Finding Sx and Sy- Statistical Methods Explained
What the Heck Are Sx and Sy?
In statistics, Sx and Sy are just the standard deviations of your x-variable and y-variable respectively. That's it. Nothing fancy.
You might see them called sx (sample standard deviation of x) and sy (sample standard deviation of y) in your textbook or calculator. They're the same thing.
These values show how spread out your data points are around the mean for each variable. A larger Sx means x-values are more scattered. A smaller Sy means y-values cluster tighter around their average.

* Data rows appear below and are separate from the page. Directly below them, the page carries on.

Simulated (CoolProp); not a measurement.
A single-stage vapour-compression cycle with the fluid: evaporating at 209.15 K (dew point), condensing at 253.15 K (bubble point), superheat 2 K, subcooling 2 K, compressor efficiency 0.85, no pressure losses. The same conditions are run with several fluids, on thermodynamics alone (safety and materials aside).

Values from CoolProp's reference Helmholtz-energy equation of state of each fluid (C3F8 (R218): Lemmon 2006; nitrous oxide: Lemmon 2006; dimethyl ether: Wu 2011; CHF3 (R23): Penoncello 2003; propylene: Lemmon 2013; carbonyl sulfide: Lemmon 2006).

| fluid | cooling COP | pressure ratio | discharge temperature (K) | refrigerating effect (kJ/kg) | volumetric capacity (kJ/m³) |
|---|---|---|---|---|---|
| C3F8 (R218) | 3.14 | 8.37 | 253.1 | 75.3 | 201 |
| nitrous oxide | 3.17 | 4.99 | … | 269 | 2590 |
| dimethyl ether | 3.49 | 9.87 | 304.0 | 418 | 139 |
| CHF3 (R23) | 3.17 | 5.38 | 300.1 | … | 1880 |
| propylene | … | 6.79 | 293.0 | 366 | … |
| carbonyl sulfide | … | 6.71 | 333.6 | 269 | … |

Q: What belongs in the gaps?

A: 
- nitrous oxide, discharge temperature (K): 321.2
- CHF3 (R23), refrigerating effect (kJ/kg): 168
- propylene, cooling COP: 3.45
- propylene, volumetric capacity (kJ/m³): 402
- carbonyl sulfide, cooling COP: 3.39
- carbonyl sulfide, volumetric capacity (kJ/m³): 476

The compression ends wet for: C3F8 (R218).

The Formula Nobody Remembers
Here's the actual formula for calculating Sx:
Sx = √[Σ(xi - x̄)² / (n-1)]
And for Sy:
Sy = √[Σ(yi - ȳ)² / (n-1)]
Where:
- xi = each individual x value
- x̄ = the mean of all x values
- yi = each individual y value
- ȳ = the mean of all y values
- n = number of data points
- Σ = sum of all values
The n-1 in the denominator is there because you're working with a sample, not an entire population. This correction (called Bessel's correction) gives you a more accurate estimate.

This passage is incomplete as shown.